First Nations Chief Satsan discusses Idle No More at Beedie event

Mar 05, 2013
Satsan (Herb George), hereditary chief of the Frog Clan of the Wet’suwet’en Nation

Satsan (Herb George), hereditary chief of the Frog Clan of the Wet’suwet’en Nation

The Beedie School of Business at Simon Fraser University and SFU Public Square hosted Satsan (Herb George), hereditary chief of the Frog Clan of the Wet’suwet’en Nation on March 1 at SFU’s downtown Vancouver campus, as he talked about the story behind the Idle No More movement and its relevance to all Canadians today.

William Lindsay, director of the SFU Office for Aboriginal Peoples, introduced Satsan, who is also a member of the Advisory Board to Beedie’s Executive MBA in Aboriginal Business and Leadership. Lindsay was followed by Dr. Vicki Kelly, assistant professor, Indigenous Education at SFU, who played an honour song on the Native American flute to welcome Satsan into the public square.

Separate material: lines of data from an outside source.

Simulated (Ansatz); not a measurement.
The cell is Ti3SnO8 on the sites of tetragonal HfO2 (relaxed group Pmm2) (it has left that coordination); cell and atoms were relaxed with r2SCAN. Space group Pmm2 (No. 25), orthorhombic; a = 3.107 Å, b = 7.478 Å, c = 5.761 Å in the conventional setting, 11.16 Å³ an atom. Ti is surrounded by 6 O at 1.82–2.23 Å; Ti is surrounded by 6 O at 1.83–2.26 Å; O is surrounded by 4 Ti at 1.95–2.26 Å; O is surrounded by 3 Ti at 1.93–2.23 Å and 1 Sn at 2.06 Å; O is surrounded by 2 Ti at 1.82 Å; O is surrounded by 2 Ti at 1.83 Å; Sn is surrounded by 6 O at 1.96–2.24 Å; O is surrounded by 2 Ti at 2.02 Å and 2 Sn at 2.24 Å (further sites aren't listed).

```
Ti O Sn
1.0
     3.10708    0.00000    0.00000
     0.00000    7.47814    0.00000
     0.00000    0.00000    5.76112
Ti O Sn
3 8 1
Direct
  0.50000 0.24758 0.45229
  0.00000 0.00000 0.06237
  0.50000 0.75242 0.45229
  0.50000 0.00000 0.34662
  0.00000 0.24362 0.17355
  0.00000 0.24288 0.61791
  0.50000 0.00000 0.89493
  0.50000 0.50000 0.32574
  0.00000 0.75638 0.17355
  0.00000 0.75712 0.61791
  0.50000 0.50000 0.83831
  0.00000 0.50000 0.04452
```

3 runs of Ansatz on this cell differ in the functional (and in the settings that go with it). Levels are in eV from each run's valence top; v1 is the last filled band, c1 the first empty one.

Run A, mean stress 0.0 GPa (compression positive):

As the musical notes echoing around the meeting room faded, Satsan explained that the Idle No More movement is concerned with sustainability for all Canadians – a powerful message given the implication of natural resources-related extraction and transportation projects located on traditional First Nations territories. Satsan noted that First Nations wish to take back their rightful place on their land, to look after it and properly protect its resources for the good of the nation.

“We [First Nations people] have an obligation to the land, to our resources, to the animals and the birds on our lands,” Satsan explained. “So when this was about to be violated, we had to stand up to defend it.”

According to the Wet’suwet’en Nation Chief, Idle No More is about more than dealing with injustice and seeking resolution of Aboriginal peoples’ inherent sovereignty in Canada. The movement is also closely associated with protection of the environment and ethical stewardship of natural resources. Its beginnings are closely associated with passage of the omnibus bill, Bill C-45, which proposed changes to environmental protection of waterways across the country. The bill was seen as immensely disrespectful of Aboriginal rights since many of the waterways losing their protection pass through First Nations lands.

After describing his long career as a spokesperson on First Nations issues, including time spent as manager for his own band and later as a representative for the chiefs of British Columbia, Satsan set the historical context, guiding the audience through a review of modern times and historical record. From first contact between what was then a successful continental First Nations trading community and the European explorers, to the continuing aftermath of the colonial Indian Act, unified voices are finally emerging from the injustice that has blighted generations.

Satsan, describing the first and subsequent Indian Acts as oppressive, admitted that he had difficulty picking out just one story suitable to illustrate the widespread poverty and repression that has occurred. Instead he chose to quote a young participant at the Enbridge hearings on Haida Gwaii who asked, “Can you explain to me, who gave you the authority to do what you have done?” to express the disbelief felt by many First Nations.

The poverty experienced by many Aboriginal peoples, its associated health and social problems, and the bias shown against First Nations peoples are the historical reasons for the longstanding frustration and grievances. But now these voices are uniting under the Idle No More movement, recognising their achievements towards self-government so far, and working for a sustainable solution for the future.

Satsan also answered questions from the audience, focusing on the need to establish a new dialogue to build relationships both internally and externally. Questions were asked about the role of the Assembly of First Nations in Idle No More, and the need for reassurance and information by other Canadians.  In reply to Lindsay’s question on why more First Nations don’t have self-governing status currently, Satsan suggested that education needs to happen internally as well. People are used to living under the Indian Act for so many generations and are afraid of change.

Remarking on advice given to him by a friend, that there’s no point in trying to fix a flat tire by shouting at it, Satsan explained that First Nations people now recognise that they can take responsibility to act on this injustice; they will be Idle No More.

“If you pick up the tools, you can fix the flat tire.”

While Canada needs to recognize the historical wrongs perpetrated by the Indian Act in order to retain its global reputation as a just and free nation, it also needs to acknowledge that the principles and values inherent to First Nations people are also inherent to the long term sustainability of Canada.

“Canada needs to acknowledge its First Nations as it goes forward; change is only possible when this recognition and respect happens.”